Wage theft is the business model of the 21st century with many companies ripping billions of dollars out of the pockets of workers. It is no accident that this has occurred. It is the result of government policies, laws designed to facilitate theft, loss of trade union rights and failure of government agencies to enforce legal minimum standards.

Every dollar an employer steals from a worker is a dollar extra in profits. That is the aim of wage theft – boosting profits.

Wage theft is the non-payment or under-payment of wages, superannuation, leave accruals, and other entitlements. It is most prevalent in franchise setups, low paid jobs, horticulture, construction, and cleaning.

Varying estimates put the amount workers lose at around $1 billion or more a year. Underpayment of superannuation at an estimated $3.6 billion per annum affects 2.4 million workers according to Industry Super Australia.

Caltex, 7-Eleven, Domino’s Pizza, Pizza Hut, Brumby’s, Michel’s Patisserie, Donut King, Chatime, Woolworths, KFC, Rebel Sport, MacPac, Coles, Target, SupercheapAuto, and Officeworks are just some of those caught out. The individual amounts in some instances run into the hundreds of millions of dollars.

The theft might involve false record keeping with cash-in-hand payments, unpaid penalty rates, unpaid overtime – all in breach of the relevant industrial relations laws. Or it might be outright underpayment taking advantage of workers who do not know their rights or fear the consequences of speaking up which could include deportation in the case of visa workers.

Employers who do the right thing by meeting their legal obligations towards their employees are put at a disadvantage. They cannot compete with the corporate thieves. They also turn to theft.


Over the past four decades collective bargaining has been undermined. Trade union density and militancy has declined as a result of anti-union legislation introduced by successive governments and employer offensives. Industrial action is now to all intents and purposes outlawed with unions, their organisers and workers subject to hefty penalties if they dare to defend their rights.

The cumulative outcome is a massive decline in trade union militancy and density. This is reflected in the Australian Bureau of Statistics data. In 1985, there were 1,876 new disputes compared with 154 in the twelve months to September 2019. That is a reduction of more than ninety per cent.

That reduction is not because capitalists suddenly became generous and gave workers and their unions everything they wanted!

There have also been equivalent declines in the number of workers involved in industrial action and the number of days lost. Strikes cost employers money, not just the workers involved.

Intense exploitation of migrant, visa workers, international students, backpackers has also occurred.

The Integrity and Employment Bill, currently before Parliament, will only intensify the exploitation of workers and make it even more difficult for trade unions to recruit and defend their members. They face the threat of deregistration and interference in their affairs by government and the Fair Work Commission.

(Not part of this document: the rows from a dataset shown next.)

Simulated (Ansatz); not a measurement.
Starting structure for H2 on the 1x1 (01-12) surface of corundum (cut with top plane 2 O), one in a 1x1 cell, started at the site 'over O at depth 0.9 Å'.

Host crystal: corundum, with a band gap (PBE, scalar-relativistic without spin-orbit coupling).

Prior to the Howard government trade union representatives had rights to inspect the employment records of all workers in a workplace where they had coverage. For example, the Metal Trades (General) Award stated:


“An authorised representative may enter any premises during working hours where relevant employees work to investigate any suspected breach of the Act, the Minimum Conditions of Employment Act 1993, the Occupational Safety and Health Act 1984, the Mines Safety and Inspection Act 1994 or an award, order, industrial agreement or employer-employee agreement that applies to any such employee in accordance with section 49I of the Act.”

Thanks to the Howard Coalition government, this right no longer exists, facilitating wage theft and non-payment of other legal entitlements.


One of the most insidious forms of wage theft occurs through the use of contractors and subcontractors. Big corporations and government departments increasingly outsource work to private contractors. The work is done for the corporation but not by “employees” of the corporation which legally carries no responsibility for breaches of employment law.

The lowest price gets the work. That price dictates the wages and conditions. There can be layers of profit – all ripped out of worker’s pockets. When it comes to making a claim for underpayment in the Commission the “employing” company has no assets and folds up.

Such practices with complex contractor and subcontractor structures are prevalent in the construction sector and in outsourcing by government departments.

Labour hire and franchising are other areas where responsibility is at an arm’s length from the lead company for whom the work is done.


Under Australia’s visa provisions backpackers can work full-time but only for up to six months. This must be with one employer. International students are limited to forty hours work per fortnight.

This gives employers incredible power over these workers who have the threat of deportation hanging over their heads if they lose their job or work too many hours. Backpackers, in particular, working in horticulture, are subjected to harassment, oppressive working conditions, and sub-human living conditions.

There have been cases of farm workers, such as from Vanuatu, being paid wages as low as $8 per hour, and experiencing abuse and subjected to appalling working and living conditions.


In the mid-1970s, labour’s share of gross domestic product (GDP) was around fifty-eight per cent. By 2017, it had declined to just forty-seven per cent. (The Australia Institute – TAI)

GDP is the total income in any year.

“The loss of labour’s share of GDP translates into the redirection of over $200 billion in income per year from workers to other groups in society (mostly corporations).” (“Workers slice of Australian economic pie gets smaller”, TAI)

“Almost the entire decline in the labour share has been reflected in a corresponding increase in the share of GDP going to corporate profits – especially the financial sector.”

After all that is the aim of wage theft.

Restore trade union rights

A range of measures are urgently required to restore workers’ rights and end this theft. They include:

  • ripping up existing industrial relations laws, including abolishing the ABCC, and replacing them with new ones recognising trade union and worker rights
  • the unfettered right to take industrial action when the union sees fit
  • right of entry of representatives of the union to workplaces to recruit and talk to members
  • right to inspect employers’ employment records
  • making wage theft a criminal offence punishable by personal as well as corporate fines and jail sentences, disqualification from being a director
  • reintroduction of centralised system of collective bargaining and trade union negotiated agreements across an industry or occupation
  • making lead companies or government departments ultimately responsible for wages and conditions
  • changing visa rules so that workers can change employers and students work more than twenty hours per week.

“Under the current oppressive laws, any trade union could at present be deemed unlawful for carrying out legitimate activity. The only way for unions to represent the interests of their members legally is for the anti-union laws to be repealed,” Communist Party of Australia national president Vinnie Molina told the Guardian.